Don't Fight Your Platform: The Right Way to Combine Databricks and Self-Managed Jobs
The Databricks-skeptic move I see most often is this: run some jobs on Databricks, keep "control" over others with self-managed Spark on EMR or on-prem, and let both read from the same S3 data lake. The reasoning is that you get Databricks' managed runtime for the jobs that benefit from it, and you retain "flexibility" for the rest.
In theory, this is a good idea. Open formats enable it. In practice, the hybrid architecture creates conflict that costs more than either pure approach would.
This post is not an argument to go all-in on Databricks for ideological reasons. It's a systems design argument: if you mix processing engines on shared data without explicit contracts, you get the failure modes of both without the benefits of either.
The Concurrent Writer Problem
Parquet on S3 has no native write coordination mechanism. There is no lock, no transaction log, no protocol for "this partition is being written to right now, stand by." If a Databricks job and an EMR job both decide to write to the same S3 prefix in the same time window, you can end up with a partially overwritten partition — some files from the Databricks job, some from the EMR job, in whatever interleaved order they completed.

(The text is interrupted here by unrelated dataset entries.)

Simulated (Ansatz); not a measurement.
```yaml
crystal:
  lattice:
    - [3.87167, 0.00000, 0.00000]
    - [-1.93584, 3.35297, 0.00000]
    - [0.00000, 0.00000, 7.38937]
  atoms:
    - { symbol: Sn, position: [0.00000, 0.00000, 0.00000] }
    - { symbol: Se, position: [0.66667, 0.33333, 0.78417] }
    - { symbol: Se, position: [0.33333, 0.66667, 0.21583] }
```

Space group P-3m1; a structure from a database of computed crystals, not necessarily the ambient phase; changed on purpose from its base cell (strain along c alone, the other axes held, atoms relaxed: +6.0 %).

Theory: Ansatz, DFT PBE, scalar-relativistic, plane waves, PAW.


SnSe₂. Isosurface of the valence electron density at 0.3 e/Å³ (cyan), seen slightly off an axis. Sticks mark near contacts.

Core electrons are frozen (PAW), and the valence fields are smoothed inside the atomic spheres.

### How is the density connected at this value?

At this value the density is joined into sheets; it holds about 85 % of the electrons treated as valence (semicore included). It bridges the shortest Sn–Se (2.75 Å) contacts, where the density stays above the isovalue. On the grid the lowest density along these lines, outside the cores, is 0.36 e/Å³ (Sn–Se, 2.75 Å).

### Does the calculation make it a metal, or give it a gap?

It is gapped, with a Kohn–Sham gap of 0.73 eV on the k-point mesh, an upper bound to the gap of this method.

The result is not a write error. It's corrupted output that reads successfully as a valid Parquet partition with wrong data. No alarm fires. The downstream job reads it and produces subtly wrong results.
# Databricks job writes to s3://data-lake/sessions/event_date=2017-07-01/
# simultaneously, an EMR job re-processes the same partition for a backfill
# Both execute:
df.write.mode("overwrite").partitionBy("event_date").parquet("s3://data-lake/sessions/")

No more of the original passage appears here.